Mexico is one of the world's most dangerous countries for news media, according to RSF
Mexican journalist Jorge Armenta was killed Saturday in Ciudad Obregon in the country's north, making him the third journalist slain in Mexico so far this year, authorities said.
"An armed attack has been confirmed that took the life of Jorge Armenta," director of digital media outlet Medios Obson, the regional prosecutor's office said on Twitter.
A municipal police officer was also killed and a second officer was wounded, it added, without providing further details on the attack.
Armenta had received threats and was under government protection, said the media watchdog group Reporters Without Borders (RSF).
RSF, which said Armenta was the third journalist killed this year, is investigating the type of protection he had.
Local authorities said they were also probing the killing.
Sonora State Governor Claudia Pavlovich Arellano said on Twitter she had directed the prosecutor to "immediately begin an investigation to establish and find those responsible for the reprehensible attack."
RSF regularly ranks Mexico alongside war-torn Syria and Afghanistan as the world's most dangerous countries for news media.
Violence linked to drug trafficking and political corruption is rampant, and many murders go unpunished.

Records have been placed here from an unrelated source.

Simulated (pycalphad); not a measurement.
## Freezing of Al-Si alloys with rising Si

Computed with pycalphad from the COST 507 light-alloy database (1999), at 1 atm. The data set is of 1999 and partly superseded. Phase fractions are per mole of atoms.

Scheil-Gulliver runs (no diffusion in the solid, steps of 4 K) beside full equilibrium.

The body of journalist Víctor Fernando Alvarez was found on April 11 in the port of Acapulco, after he disappeared on April 2.
He was confirmed as the second journalist to be murdered in Mexico this year following Maria Elena Ferral, who was shot dead by two assailants on motorbikes when getting into her car in the eastern state of Veracruz in March.
In 2019, 10 journalists were killed in Mexico, according to an RSF count.
Friday marked the third anniversary of the murder of Mexican journalist Javier Valdez, who had freelanced for AFP for a decade and was a correspondent for the national daily La Jornada and co-founder of the weekly Riodoce.